We are not the only ones so afflicted. The power of narrative in the Unites States, for example, is at least equally staggering. The fiction of WMDs in Iraq was so great that it silenced every proof. After 9/11, Republicans convinced a frightened polity that they must sacrifice their liberties for their freedom, and no one picked up a thesaurus. No doubt India, too, believes in a narrative that is the mirror of our own: inverted, and equally untrue.
It is irrelevant: we cannot judge ourselves by the failings of others, but by the successes we aspire to.
What makes the best stories truly powerful is the proverbial grain of truth. US foreign policy has often acted against our interests. Some in India do truly wish us terrible harm. Democracy is indeed a chaotic mess that can take decades to evolve. But we must parse the grain from the chaff, a task as thankless and unromantic as it is necessary.

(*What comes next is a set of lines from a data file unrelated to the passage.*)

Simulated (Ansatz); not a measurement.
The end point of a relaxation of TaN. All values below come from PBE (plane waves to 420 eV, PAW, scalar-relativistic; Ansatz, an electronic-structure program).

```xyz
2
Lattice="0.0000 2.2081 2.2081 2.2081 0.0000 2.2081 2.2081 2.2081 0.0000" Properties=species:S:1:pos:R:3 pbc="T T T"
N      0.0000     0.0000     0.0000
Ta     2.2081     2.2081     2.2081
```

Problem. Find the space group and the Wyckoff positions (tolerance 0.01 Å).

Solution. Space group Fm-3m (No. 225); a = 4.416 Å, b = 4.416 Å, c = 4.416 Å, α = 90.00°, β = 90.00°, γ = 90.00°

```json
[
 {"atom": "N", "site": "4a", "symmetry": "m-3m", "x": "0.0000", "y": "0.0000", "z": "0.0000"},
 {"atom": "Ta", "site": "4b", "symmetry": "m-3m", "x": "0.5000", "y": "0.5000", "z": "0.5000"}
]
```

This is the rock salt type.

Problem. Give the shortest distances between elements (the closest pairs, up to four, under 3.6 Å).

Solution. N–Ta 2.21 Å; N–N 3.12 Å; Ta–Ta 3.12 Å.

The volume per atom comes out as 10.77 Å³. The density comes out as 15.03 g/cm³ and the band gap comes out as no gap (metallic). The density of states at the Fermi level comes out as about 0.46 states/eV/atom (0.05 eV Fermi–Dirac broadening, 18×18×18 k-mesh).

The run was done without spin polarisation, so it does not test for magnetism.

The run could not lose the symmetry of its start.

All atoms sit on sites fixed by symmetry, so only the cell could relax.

The worlds complexities are made up of more shades than we can imagine. To be open-minded makes many of us profoundly uncomfortable. It means letting go of the story, our place in it, and becoming adrift in a chaotic world where right and wrong are woven into an incomprehensible tapestry.
I am no purist; if the truth were of no practical help I would be content to let it rot. But if we are blind to the awkward and messy truths of the world we will stumble forever, never knowing the way forward.